The most frequent definition of art I've heard from artists is "if the artist indeded for it to be art, then it is"--except when it's still art regardxless of intent.

Personally, I filter most of the pieces attempting to be outrageous and push the boundries into a category of meta-art. It's interesting, important, and far to prone to be done badly.
to be honest, it would be more interesting to see artists actively trying to make pieces that are not art, in order to make a point about the boundary, than to see the latest batch of random color or form that the artist then has to explain in terms nobody but an art major would understand or care about.

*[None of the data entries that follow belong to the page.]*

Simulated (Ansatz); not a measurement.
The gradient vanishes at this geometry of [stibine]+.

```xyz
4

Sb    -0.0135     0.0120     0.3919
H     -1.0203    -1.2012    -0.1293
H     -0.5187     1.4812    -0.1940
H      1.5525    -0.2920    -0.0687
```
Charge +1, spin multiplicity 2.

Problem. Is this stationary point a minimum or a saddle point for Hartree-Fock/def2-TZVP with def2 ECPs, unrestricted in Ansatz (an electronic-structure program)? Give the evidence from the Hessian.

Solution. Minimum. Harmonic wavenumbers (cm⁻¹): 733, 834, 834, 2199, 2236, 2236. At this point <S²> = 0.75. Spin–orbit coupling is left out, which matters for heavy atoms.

Kolter, I have to say, you are wrong, though not for the reason that other people are giving you. You can't classify things as not art as an individual, because the boundary has been pushed so far that it almost doesn't exist. There are no rules any more, and because of that plethora of examples, good, bad, and ugly, any example you can give for something being lazy, or not art, will have something you have to admit is art even farther along the trail. not only that, but many fairly uinimpressive pieces of work take more time and work than some fairly awesome pieces. As for the red square, I'm pretty sure I know what you are talking about, and short of a half hour speech about meaning of form, color, interaction, and a half dozen other issues and influence, including the place of the work in the sphere of artistic progression, I'm not going to change your mind. Just take the word of the art historians for it--it is art, and it's important art.

Personally, I'm of the impression that art has gone so far down the road of "no rules" for what art is, that a movement dedicated to producing art within a strict framework of rules will be starting soon inevitably. The problem with the massivly dissaciated movements in art right now iss too much freedom, so artists end up sopinning their wheels, doing the same things over and over again, or exploring new media without any unified idea of where they are going, and you end up with a mish-mash nonsense, as well as young artists trying to push the boundaries who really can't compete with the dadaists.

In addition, since the eighties, there has been a movement in modern art wherein the piece is less important than the way in which it is explained--galllery talk and artist bullshit become the defining emphasis of the piece, which means that a lot of absolutely dreadful work is getting through because the artist can talk it up.